International Manual

Thin capitalisation: practical guidance: creating agreements between HMRC and the group: introduction to the main features of the agreement

How an Advance Thin Capitalisation Agreement (“ATCA”) should look

An example of a “model” ATCA is at INTM520100. This was issued alongside Statement of Practice (SP) 01/12 (INTM520085) which sets out the ATCA process.

At the conclusion of thin capitalisation enquiries or of the ATCA application process, a written agreement is (in most cases) put in place to provide an agreed method and set of parameters for calculating the arm’s length amount of interest for each year of the agreement, for up to five years into the future.

An ATCA is made under the advance pricing agreement legislation in Part V of TIOPA10, and is no longer linked to the treaty clearance process.

Where the discussions have followed the recommended ATCA process, the borrower should have submitted firm proposals for an agreement at the outset, as required by TIOPA10/S223. Once the content of the ATCA is agreed, the borrower should be asked to put together a draft agreement on that basis (or amend their draft accordingly). The company or its representatives are best placed to draft the agreement, since they are seeking the agreement and will need to be comfortable with the commitments they are making. Both sides can then fine tune and agree terms. It is at that stage only a draft, and there may in some cases be quite serious differences as to the detailed terms, but this should not turn into a prolonged round of tweaking for either party.

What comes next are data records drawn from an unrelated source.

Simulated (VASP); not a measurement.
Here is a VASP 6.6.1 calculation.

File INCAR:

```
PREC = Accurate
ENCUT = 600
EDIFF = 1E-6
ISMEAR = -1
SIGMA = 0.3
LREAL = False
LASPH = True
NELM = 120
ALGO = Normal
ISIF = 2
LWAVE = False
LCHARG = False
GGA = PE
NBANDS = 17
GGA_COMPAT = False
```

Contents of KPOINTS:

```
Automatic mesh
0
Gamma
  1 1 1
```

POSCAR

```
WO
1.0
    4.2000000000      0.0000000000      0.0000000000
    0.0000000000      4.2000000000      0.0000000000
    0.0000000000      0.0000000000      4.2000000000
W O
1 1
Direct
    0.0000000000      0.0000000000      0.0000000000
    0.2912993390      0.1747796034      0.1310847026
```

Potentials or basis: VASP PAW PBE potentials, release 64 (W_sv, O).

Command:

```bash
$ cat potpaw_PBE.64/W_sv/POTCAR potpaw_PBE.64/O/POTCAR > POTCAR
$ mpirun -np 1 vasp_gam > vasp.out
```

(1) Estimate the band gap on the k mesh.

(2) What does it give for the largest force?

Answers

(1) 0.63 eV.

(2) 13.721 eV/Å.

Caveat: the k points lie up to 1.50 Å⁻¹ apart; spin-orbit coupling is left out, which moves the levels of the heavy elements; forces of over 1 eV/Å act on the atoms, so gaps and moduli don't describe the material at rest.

To guard against future disputes about the terms of an agreement, it is important that it is carefully worded, unambiguous and contains a full and mutually understood description of each point that has been agreed. The Model ATCA issued with SP01/12 is reproduced for convenience at INTM520100, and may be adopted and adapted with such modifications as are necessary.

A standard agreement will normally address the following points:

  • the maximum amount of the loan or loan facility (a cap on the debt) - INTM520020 
  • the interest rate - INTM520030 
  • start and end date for the duration of the agreement - INTM520040 
  • the financial conditions to be fulfilled by the UK borrower - INTM520050 
  • the tax treatment of interest paid if the conditions are fulfilled - INTM520050 
  • the consequences of a breach of the agreement by the UK borrower - INTM520060 
  • any particular conditions under which covenant breaches will be ignored or modified - INTM520070 
  • monitoring procedures - INTM520080 
  • annual, or more frequent, notification requirements - INTM520090 

It is impossible to produce an exhaustive list or create a model agreement which allows for every eventuality, but these are the basic features of a comprehensive agreement.

It may be necessary to include additional clauses for dealing with specific characteristics or issues, such as:

  • a clause covering transfer pricing treatment of money held by the company (see INTM501000 on interest imputation). Cash may be retained by a UK company because the overseas parent or connected lender does not want it repaid - perhaps for UK or overseas tax reasons. Furthermore, such money may not earn an arm’s length reward if it is on-lent within the group. A loan which has outlived its purpose may be vulnerable to challenge under CTA09/S441 (FA1996/SCH9/PARA13).
  • a declaration that an interest-free loan will remain so for the duration of the agreement.
  • a statement that any capital contributions or interest free loans will remain in place for the duration of the agreement.
  • a clause specifying the proportions of debt and cash/equity which will be applied to future acquisitions, where discussions suggest that this is a low risk and practical provision. This would only apply to a modest level of expenditure, and a cap on its application would be advisable. This might be helpful where a cash generative business was intending to make acquisitions.
  • a clause to restrict dividend payments in order to avoid the situation where all profits are paid up as dividends while acquisitions are debt funded.
  • a clause which details where disallowances will fall where more than one company or source of funding is affected.

Some of the above will be fairly routine; others more unusual. This list cannot cover every eventuality, and it may be necessary to agree additional clauses in order to address specific issues. The Transfer Pricing Team at CSTD Business, Assets & International is happy to advise.

The chapter from INTM522000 onwards contains information about third party loan agreements that may helpful when setting up an agreement.